Monday, August 23, 2010

Laporte's lemma: A workaround for Buzz lists using Google Reader

I need to thank Gord Wait for putting this idea back in my head in an actionable way. If you're a buzz user, you may feel beset by noise. You're following a lot of interesting people, but some of them post infrequently such that their posts are hard to discern in the flow.

There have been many calls for twitter-like buzz lists to solve this problem. Essentially, you would create lists of people whose updates you wanted to track, and then by clicking on the lists, you would see only the updates from those people.

Such lists have not been forthcoming from the buzz team. However, as Gord reminded me, you can simulate such a list by using the atom representation of the person's public activity stream, and then grouping all of the people you want to follow into a folder in reader.

The question is: What is the url to that atom stream representation? Well, it turns out it has a canonical form that looks like so:

https://www.googleapis.com/buzz/v1/activities/UserNameOrNumericID/@public 

For instance, if you wanted to follow me this way, the following URL with my user name would suffice:

https://www.googleapis.com/buzz/v1/activities/fpgibson/@public

Some people don't want to reveal their user name, so you're only able to get their numeric ID. It's the exact same format. Here's me via numeric ID:

https://www.googleapis.com/buzz/v1/activities/114242352345417873286/@public

In each of these URLs, the part in green represents the service you are calling, and it never changes. The part in red is a modifier indicating that you only want what the poster chooses to share with everybody. That also never changes (You can't track private posts in Google Reader because it does not support the authentication required).

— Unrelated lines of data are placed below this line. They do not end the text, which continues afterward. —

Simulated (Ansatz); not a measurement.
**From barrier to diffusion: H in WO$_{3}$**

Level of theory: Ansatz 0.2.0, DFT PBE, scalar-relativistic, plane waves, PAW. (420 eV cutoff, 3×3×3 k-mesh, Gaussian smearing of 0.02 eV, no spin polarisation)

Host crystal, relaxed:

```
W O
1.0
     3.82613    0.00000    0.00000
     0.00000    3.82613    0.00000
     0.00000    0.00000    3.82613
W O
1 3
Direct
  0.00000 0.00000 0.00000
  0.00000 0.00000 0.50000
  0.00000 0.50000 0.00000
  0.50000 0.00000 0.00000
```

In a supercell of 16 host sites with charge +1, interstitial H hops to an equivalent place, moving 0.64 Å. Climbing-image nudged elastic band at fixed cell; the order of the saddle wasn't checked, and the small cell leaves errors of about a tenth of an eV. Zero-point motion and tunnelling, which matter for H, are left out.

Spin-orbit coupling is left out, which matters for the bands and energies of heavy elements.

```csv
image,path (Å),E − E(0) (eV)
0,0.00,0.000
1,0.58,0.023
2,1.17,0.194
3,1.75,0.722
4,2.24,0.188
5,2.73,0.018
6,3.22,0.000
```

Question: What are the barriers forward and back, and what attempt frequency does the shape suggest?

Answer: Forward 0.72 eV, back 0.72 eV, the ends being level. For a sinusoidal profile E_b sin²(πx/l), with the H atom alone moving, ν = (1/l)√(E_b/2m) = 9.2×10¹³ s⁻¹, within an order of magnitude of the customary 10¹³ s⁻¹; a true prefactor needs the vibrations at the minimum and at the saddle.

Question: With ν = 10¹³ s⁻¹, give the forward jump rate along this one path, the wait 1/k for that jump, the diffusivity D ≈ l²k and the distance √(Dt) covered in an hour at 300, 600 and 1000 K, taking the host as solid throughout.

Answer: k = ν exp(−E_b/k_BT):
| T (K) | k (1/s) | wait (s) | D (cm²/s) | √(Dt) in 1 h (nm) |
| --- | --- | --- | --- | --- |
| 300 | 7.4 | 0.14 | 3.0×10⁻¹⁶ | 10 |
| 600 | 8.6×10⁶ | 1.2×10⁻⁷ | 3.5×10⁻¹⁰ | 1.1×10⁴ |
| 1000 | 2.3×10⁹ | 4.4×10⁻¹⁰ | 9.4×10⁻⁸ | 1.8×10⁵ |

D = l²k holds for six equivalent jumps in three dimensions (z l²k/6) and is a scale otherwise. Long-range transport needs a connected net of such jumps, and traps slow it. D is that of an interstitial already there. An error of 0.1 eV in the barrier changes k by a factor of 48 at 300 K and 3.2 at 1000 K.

This is how I'll track the 70 students I'll have using buzz in two weeks.

So, why is this called Laporte's lemma?

The title is meant as a humorous take on Leo Laporte's abandonment of buzz this past weekend because he felt people didn't notice his stuff anyhow and Louis Gray's response that that might be because he, Louis, had so much other stuff in his stream. As a result, Leo's absence went unnoticed by Louis.

In the world of mathematics, a lemma is a little side proof one does in getting to the main event or it is an easy to derive consequence of a proof that has practical import. It's in this latter sense that I meant the word in the title.